The evenings at Balule are always intensely peaceful, which is in contrast to the flurry of activity that precedes them when night starts to fall. The swallows are returning to their nests, and the hippos are snorting at one another, presumably discussing how awesome the Olifants river area is. You get to appreciate this here because like I said earlier, it's so perfectly isolated.
We opted to skip the afternoon drive this day and enjoyed the patrolling hyena who seem to still be conditioned to wait for a cheap meal. Evenings can be a bit shorter here, as there are no lights, only the paraffin lamps, so we wanted to make the most of it. Our head torches were dug out of the bags and they gave just enough light to ensure we never burned the braai meat or knocked over our flimsy camping wine glasses.
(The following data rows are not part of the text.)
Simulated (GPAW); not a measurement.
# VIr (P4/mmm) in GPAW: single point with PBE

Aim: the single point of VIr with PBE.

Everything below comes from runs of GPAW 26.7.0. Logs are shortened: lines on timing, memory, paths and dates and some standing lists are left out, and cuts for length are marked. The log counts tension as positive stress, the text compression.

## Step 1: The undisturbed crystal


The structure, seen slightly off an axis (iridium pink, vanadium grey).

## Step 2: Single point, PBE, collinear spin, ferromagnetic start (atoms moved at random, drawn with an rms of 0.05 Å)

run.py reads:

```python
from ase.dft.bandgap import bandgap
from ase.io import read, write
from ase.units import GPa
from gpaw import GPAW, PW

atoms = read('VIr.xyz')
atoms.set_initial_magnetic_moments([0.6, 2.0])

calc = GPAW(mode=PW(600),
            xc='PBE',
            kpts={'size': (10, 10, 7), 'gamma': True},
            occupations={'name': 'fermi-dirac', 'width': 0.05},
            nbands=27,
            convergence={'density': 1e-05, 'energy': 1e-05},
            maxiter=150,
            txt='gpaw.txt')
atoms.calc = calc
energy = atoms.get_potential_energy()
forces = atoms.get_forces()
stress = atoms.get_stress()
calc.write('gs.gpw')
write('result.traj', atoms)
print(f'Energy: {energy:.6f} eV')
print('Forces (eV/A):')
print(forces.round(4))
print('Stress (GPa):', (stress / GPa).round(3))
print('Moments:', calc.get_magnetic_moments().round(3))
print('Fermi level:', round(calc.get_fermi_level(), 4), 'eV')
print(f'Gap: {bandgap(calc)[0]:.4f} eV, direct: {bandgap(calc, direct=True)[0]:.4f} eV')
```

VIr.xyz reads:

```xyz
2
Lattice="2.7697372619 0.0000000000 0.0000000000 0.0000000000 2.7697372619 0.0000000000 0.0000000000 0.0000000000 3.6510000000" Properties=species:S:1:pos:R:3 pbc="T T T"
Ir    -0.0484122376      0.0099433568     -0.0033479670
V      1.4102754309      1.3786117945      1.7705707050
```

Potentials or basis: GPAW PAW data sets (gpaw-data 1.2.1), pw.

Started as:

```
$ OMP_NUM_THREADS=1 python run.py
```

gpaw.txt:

I was just reminded about an amusing thing that hapenned to us while braaing. All of a sudden someone from another bungalow rushed up to us (in the pitch dark) and put his meat on our braai, without even introducing himself ;| We were all sitting there in a bit of disbelief while he casually explained his fire is going out and he needs to bbq his chicken. This all seemed completely normal to him. Welcome to Kruger you crazy Canadian.
Morning came and at 4:30 we were out of the camp again, and if you don't know Balule, please be careful of the electric wire at perfect height on the gate. My father has amusingly (for me) shocked himself when coming back into the camp on a previous trip.
The Mopani trees dominate a fair bit of the vegetation to the immediate north of Olifants, and in summer can make viewing anything deeper than 10m into the bush, quite tricky. It's also not the favourite meal of a lot of your antelope you'll encounter further south, so you really need to be on top of your game.
We spent some time at the lookout on the S44 Letaba River Road enjoying the waterbuck down below and the hippos grunting in the distance.
We saw some beautiful Kudu bachelor herds, which as I mentioned earlier, always deserve a second look and a photo.
By the time we returned to camp, we were the only ones there. Our Canadian friend had excused himself without so much as a goodbye

. We proceeded to move the tables around like we owned the place, and soon had our own breakfast preparation area setup next to the fence, which was right alongside the river.
My wife ambitiously tried to cook us pancakes in our Skottel for breakfast. Well, they were definitely 'bush' pancakes, 'blackened' on one side and a bit doughy on the other. I blame our equipment.

A standard skottel pan is actually a flawed design, why could they not have made the pan flat, like a frying pan. Problem solved. We had the local hyena patrol accompanying us while we enjoyed out breakfast Savannah's.
See you again Balule, especially your wonderful camp staff and your hyenas!